Feature F1 Unlocked
PALMER: Did Spain offer us a clue as to when Mercedes might be able to seriously challenge Red Bull?
The Spanish Grand Prix weekend threw up some surprise results on Saturday and some mysterious drops in form on Sunday – as well as a leap forward for Mercedes to get them a first double podium of the season.
Barcelona is an outlier circuit from the season thus far, but will become more the trend moving forwards. That’s because it’s the first permanent circuit that we’ve been to this year since the season opener in Bahrain – and even Bahrain has characteristics that are more akin to a street circuit, with really high track evolution and massive rear tyre limitations.
After an abnormal run of street circuits to kick the season off, and with Imola having been called off, Barcelona – typically the first European race and classic benchmark of the season – has come a bit later than usual.

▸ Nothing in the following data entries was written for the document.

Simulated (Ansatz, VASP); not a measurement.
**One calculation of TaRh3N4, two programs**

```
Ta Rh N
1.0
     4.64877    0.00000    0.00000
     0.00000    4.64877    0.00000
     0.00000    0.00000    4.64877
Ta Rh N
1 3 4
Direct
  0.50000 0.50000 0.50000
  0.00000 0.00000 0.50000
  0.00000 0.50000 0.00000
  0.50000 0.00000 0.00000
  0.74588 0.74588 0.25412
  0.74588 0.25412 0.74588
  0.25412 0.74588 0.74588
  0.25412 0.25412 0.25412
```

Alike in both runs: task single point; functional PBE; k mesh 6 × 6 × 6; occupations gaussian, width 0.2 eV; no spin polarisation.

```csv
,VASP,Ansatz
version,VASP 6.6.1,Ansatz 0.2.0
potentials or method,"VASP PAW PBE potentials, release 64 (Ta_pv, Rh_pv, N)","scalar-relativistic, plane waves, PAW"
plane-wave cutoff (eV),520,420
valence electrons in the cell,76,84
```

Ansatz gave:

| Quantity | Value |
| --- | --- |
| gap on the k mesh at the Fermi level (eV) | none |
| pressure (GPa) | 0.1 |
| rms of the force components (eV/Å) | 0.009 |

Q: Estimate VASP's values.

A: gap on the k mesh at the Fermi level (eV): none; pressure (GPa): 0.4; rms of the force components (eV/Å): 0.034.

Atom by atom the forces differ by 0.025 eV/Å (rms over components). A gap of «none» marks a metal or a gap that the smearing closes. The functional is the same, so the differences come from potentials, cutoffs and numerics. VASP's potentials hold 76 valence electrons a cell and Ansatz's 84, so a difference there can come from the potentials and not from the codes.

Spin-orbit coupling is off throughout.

Not only is it a track everybody knows and can attack from the start, it’s also more forgiving with the walls further away. Crucially there are major changes to how the tyres work, which I think threw up the changes to the results.
Unlike the smooth asphalt on a lot of the newly surfaced temporary tracks, the asphalt in Barcelona is very abrasive, which immediately means higher degradation as the tyres get a rougher time with constant micro-slides over the surface.
The removal of the fiddly final sector chicane also amplified this effect, increasing the overall load of the tyres around the lap because they have to work much harder in fast corners than slow ones.
It also shifted the balance of tyre wear from rear to front. Typically in Barcelona you’d have to look after your front left tyre but also the rears as well, because of the clockwise nature of the circuit, fast corners and some tight traction zones.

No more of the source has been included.